I want to have a textarea update a database column and then pull down the info from that column and display it, without refreshing.

I'm using JQuery and AJAX and PHP and SQL to do this. So far I've been able to update the database row using my $.post() call. The strange thing is, my variables don't seem to be passing to the page - when I try to echo them or look at them they don't show up.

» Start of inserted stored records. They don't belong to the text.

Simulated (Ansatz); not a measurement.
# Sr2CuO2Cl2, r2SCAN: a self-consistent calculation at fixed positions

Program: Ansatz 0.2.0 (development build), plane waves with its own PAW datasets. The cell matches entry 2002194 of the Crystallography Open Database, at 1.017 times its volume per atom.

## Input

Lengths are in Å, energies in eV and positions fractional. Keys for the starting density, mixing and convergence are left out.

Here is my simple index page and call (page names aren't indicative of what I'm trying to do, just placeholders):

<head>
<script src = "https://ajax.googleapis.com/ajax/libs/jquery/1.5.2/jquery.js" type="text/javascript"></script>
<script type = "text/javascript">

$(document).ready(function() {
	
		$("#updatefield").click(function(){
			$.post(
				'crud.php',
				{ 
				contentvar:$("#contentvar").val(),
				inputvar:$("#inputvar").val(),
				},

				function(response)
				
					{
					$("#pull").fadeIn('fast');
					$("#pull").load("crud.php");
					$("#display").load("pull.php");
					}
				)
	
			return false;
		});
});

</script>


</head>
<body>
<form>
<select id ="inputvar">
<option value="page1a">page1a</option>
<option value="page1b">page1b</option>
</select>
<textarea id = "contentvar">
</textarea>
<input type="submit" value="Update" id="updatefield" />
</form>

<div id = "display"></div>
<div id="pull"></div>
</body>
</html>

And here is the processing code in my 'crud.php' file.

<?php
require_once('../Connections/ejournals.php');
 
$inputvar = $_POST['inputvar'];
$contentvar = $_POST['contentvar'];
$uservar = 6;


 $updateSQL = sprintf("UPDATE UserTemp SET $inputvar='$contentvar' WHERE EJUID=$uservar");

 mysql_select_db($database_ejournals, $ejournals);
  $Result1 = mysql_query($updateSQL, $ejournals) or die(mysql_error());


?>

Again, the code IS updating the database row. I'm just getting a SQL Syntax error. The error I get is "You have an error in your SQL syntax; check the manual that corresponds to your MySQL server version for the right syntax to use near '='' WHERE EJUID=6' at line 1"

Notice the variable $contentvar shows as '' in the error, but the row updates correctly. Why? How?

The only thing I can think is maybe I'm sending the $.post() variables to 'crud.php' the wrong way.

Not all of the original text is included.